Here’s a typical flow for our services that is working very well for us: (Notice the 78:44 time stamp total at the bottom on an extra full day.  At North Life, we aim for 75 minute long services as long as the preacher cooperates.)

Save all of the perfunctory aspects of the service until after the message.

Nothing wastes the extra-alertness and focus in your audience more than a service front-loaded with announcements, offerings, and empty banter.  The only items that should precede the sermon are those necessary to prepare hearts and minds for the sermon.  In my humble opinion, this includes 4-5 congregational songs, prayer, and possibly a video or special.  That’s it!  When it comes to getting the congregation up to speed spiritually, less is usually more. May I be careful to add that the other necessary things like announcements, baby dedications, new members, and offering are important but need to happen AFTER that prime sixty or so opening minutes where you have the best, most complete attention of your audience.

The preacher, if at all possible with other staffing, should not speak in the service before reading his sermon text.

I hope it is not true in your church, but far too many services involve the one preaching doing most of the auxiliary talking, praying, and segues.  A variety of voices tends to add energy whereas a singular voice tends to detract. Consider the following example: the worship leader should do the opening prayer, not someone else that is not a part of leading worship-this will break the efficient flow of the opening sets of worship.  You, as the senior leader, may be tempted to say, “But I want to be a part of what is said and sung in the non-preaching segments of the service.”  To that concern I would respond that you can be an integral part, but only beforehand (meet with/follow up with your staff and lay leaders) and then during the service as an active participant (listen, sing, pray under the leadership of another).  If the congregation hears the preacher’s voice too early in the service, it will, by default, begin to tune out earlier in the preaching time. It is also healthy and rejuvenating for the congregation to see the lead pastor on “complete voice rest” while not only out of town on a regular, intentional basis but also through in-house and guest preachers. Especially the allowance of younger, emerging preachers in your midst will allow the message of Christ to actually outlive you-talk about a “longer sermon”!  It is counter intuitive, but less speaking on other fronts actually amplifies and expands your opportunity to preach when it is your God-given responsibility.
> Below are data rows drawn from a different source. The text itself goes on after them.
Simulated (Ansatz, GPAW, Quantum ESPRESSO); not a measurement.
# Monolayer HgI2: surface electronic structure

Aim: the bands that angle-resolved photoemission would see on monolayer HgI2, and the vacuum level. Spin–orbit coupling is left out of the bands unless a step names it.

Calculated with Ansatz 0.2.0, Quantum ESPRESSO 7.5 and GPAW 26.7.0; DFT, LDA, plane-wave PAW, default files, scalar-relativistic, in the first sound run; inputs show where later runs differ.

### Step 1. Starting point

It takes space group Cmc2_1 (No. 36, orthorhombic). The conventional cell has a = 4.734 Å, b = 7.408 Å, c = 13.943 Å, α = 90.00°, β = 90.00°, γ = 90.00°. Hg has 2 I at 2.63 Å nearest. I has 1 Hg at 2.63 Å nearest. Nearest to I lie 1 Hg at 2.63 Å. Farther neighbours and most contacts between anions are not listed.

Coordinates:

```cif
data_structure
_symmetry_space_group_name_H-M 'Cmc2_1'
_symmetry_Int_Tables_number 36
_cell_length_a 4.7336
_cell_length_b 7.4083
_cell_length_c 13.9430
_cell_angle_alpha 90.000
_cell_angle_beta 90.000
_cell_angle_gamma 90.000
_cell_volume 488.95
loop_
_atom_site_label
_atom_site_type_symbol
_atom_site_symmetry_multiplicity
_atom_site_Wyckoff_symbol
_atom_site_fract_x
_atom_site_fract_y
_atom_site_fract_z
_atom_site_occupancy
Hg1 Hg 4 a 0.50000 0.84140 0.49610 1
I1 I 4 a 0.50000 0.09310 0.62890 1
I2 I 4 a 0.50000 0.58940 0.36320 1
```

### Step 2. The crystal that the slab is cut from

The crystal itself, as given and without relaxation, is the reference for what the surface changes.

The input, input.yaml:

Include your sermon outline with blanks for the congregation to complete in the bulletin.

Any honest preacher will admit that very few things encourage their ministry more than seeing a listener taking copious notes.  What we don’t realize it that more of our audience would do so…if we would give them a little more help.  I believe that the sermon outline being in the bulletin provides several benefits: 1) It helps the sermon content to be understood and applied with greater clarity.  As the adage declares, “Thoughts tend to disentangle themselves when they pass through our lips and fingertips.”  2) It helps the audience to get a feel for the overall development of the sermon and how to “pace” their attention as they look ahead.  One reason longer sermons tend to lose an audience is not because of the length but the gnawing doubt that “it will ever end.”  Be sure to preach sermon outlines that give equal time to each primary point.   3) It empowers the audience to hold the preacher accountable on the flow and balance of the sermon.  Instead of feeling passive, they now sense a level of partnership and alignment to help move the sermon forward with their attention.  (If you can tap into this latent potential in every room that hears your preaching, it is huge and you can often “feed off of your audience” in a way that borders on supernatural!)

Use slides with each main point on your auditorium screens.

This may seem obvious, but far too many preachers have still not realized the significance of the eye-gate that can add to the listening ceiling of their flock.  I recently came across this statistic: the human brain processes one hundred bits of text data per second on a printed page and one million bits per second of pictorial data on a screen.  That means a picture is actually worth not one thousand but one million words!  Wow!  Just as the early churches used stained glass, the modern church and its preachers should take advantage of screens.  While I don’t put every sub-point up on the screen, I do project every major one and…supplemental illustrations and powerful quotes.  If you were to interview our church members about the snapshots they have in their mind from last Sunday’s sermon, the majority would probably have a thought or application God burned in their heart that is connected to an image that we projected.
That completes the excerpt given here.